Tuesday, October 20, 2009

Chronicle Series about Adjuncts in Chicago

The Chronicle of Higher Education has published a survey series about adjunct and contingent faculty in the Chicagoland area. The final data is very interesting and disturbing. Please share this information to your peers and colleagues. This could have greater implications on the national debate about the rapidly increasing number of non-tenure-track faculty in higher education.

Adjuncts who teach part time are now about half of the professoriate, making them a crucial sector of academe. But information on their daily jobs, their qualifications, and their motivations is sparse. To help fill the gap, we focused, both in a survey and in intensive reporting, on adjuncts in the Chicago metropolitan area. The region's rich mix of public and private four-year institutions and community colleges provided a lens through which to view the variety of adjunct employment.

Sunday, October 18, 2009

SLA New Proposed Name: Association for Strategic Knowledge Professionals

The Special Libraries Association, the unit that represents information professionals in many specialized collections and organizations, has announced recently its proposed new name to the Association for Strategic Knowledge Professionals (AskPRO) to capture the diversity of fields within the profession. This process is part of the Alignment Research Project which started in 2007 when leaders realized the original name does not reflect 21st century skills and expectations in an increasingly knowledge-based society. There has so far been mixed reactions. Some believe this new name excludes librarians and devalues the library science degree. How do you feel about this new name?

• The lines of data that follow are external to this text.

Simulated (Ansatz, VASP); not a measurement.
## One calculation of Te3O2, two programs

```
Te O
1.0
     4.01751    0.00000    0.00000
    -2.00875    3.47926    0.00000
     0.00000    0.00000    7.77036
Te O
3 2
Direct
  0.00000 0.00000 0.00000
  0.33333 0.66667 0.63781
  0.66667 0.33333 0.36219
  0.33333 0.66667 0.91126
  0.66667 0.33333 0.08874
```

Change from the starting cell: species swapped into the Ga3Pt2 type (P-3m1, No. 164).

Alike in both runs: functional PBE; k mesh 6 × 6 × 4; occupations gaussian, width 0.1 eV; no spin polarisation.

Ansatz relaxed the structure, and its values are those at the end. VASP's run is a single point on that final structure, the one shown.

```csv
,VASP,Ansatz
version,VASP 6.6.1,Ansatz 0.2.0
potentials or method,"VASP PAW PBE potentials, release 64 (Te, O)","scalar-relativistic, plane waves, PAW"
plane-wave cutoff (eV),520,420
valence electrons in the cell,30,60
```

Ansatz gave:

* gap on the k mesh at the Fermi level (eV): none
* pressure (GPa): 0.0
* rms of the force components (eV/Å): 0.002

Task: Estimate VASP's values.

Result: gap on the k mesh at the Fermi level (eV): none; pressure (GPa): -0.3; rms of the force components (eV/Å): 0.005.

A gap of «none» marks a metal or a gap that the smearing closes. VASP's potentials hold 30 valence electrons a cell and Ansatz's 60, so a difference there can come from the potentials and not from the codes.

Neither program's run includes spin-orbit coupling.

You may also discuss your views about this proposed change on Facebook.

Friday, October 16, 2009

NYTimes: Does the Brain Like E-Books?

The New York Times Room for Debate blog has a popular discussion about the future of books. Personally, I have never used an Amazon kindle or portable device to access and read text from a screen. Call me old-fashioned, but I need to highlight and write notes on the margins.

Here is the question:
Is there a difference in the way the brain takes in or absorbs information when it is presented electronically versus on paper? Does the reading experience change, from retention to comprehension, depending on the medium?

Sunday, October 11, 2009

Newsweek: How Libraries Are Becoming Career Centers

This April 2009 Newsweek article is another great example illustrating how librarians help patrons everyday, particularly in finding and providing information about employment opportunities in a struggling economy. Librarians can also inspire hope to job seekers who need assistance in a community setting. Another great factor is the writer works in the Metro Detroit area.
Libraries are my world. I've been a patron all my life, and for the past nine years I've worked at multiple libraries and archives in and around Detroit. The library as an institution has many roles, but as our country struggles through an economic crisis, I have watched the library where I work evolve into a career and business center, a community gathering place and a bastion for hope.

This quote below explains how the economy has affected the state of Michigan:
I interpreted people's interest in our business collection as the first step to pursuing their dreams, but these patrons were not motivated by dreams. They were responding to reality, and they were looking for Plan B. In Michigan, a slew of unfortunate circumstances caused the first rumblings of recession. Rising unemployment was compounded by rampant foreclosures. The auto industry went spiraling, and with it, their suppliers, then neighborhoods. Michigan's deficit grew, budgets were slashed and business slowed. Southfield used to headquarter five Fortune 500 corporations; today only Lear Corp. remains. As the city shed business, it shed tax revenue as well. Department budgets shrank and a hiring freeze permeated the city.

Do you know any examples of libraries becoming career centers in your local community?

Thursday, October 8, 2009

Top 10 Reasons to Become a Librarian

I found this website that lists the top ten reasons to become a librarian. This is a good introduction for those who are undecided about their post-college career options. I am spreading the word about a career in library and information science because there are too many misconceptions about the field (macro social work also suffers this same identity crisis as well!). An ALA-accredited degree is very flexible because there are a wide range of specializations (public, academic, corporate, nonprofit, government, freelance, etc.). Click here to read a longer description about each point listed below.

1. You Have a Passion for Organization

2.You Never Want to Stop Learning

3. You Enjoy the Silence

4. It’s a Profession With Range

5. It Goes So Well With Your Flawless Sense of Style

6. Your Co-Workers Are Probably Just as Cool as You

7. You Want to Learn Skills You Can Use

8. You’re Into Books on the Company Dime

9. You Enjoy Getting Time Off

10. You Want a Job with Security

The librarian of the 21st century should be comfortable working with metadata and technology tools (e.g., web 2.0, web design, etc.). The librarian should also enjoy helping people find information in more valuable ways.

Tuesday, October 6, 2009

Attention Macro Social Workers: How to Network and Find a Job

I found another blog dedicated to macro social work (woo-hoo!). He suggests five ways to find a job in your area (I am writing this in my own words):

1. Decide which track in macro social work you want to pursue (i.e., managing an organization, community organizing, program evaluation, or policy/advocacy work).

2. Do you want to work for a non-profit organization? foundation? the government? Think like an enterprising student. Search for organizations that have positions similar to what you would like to do.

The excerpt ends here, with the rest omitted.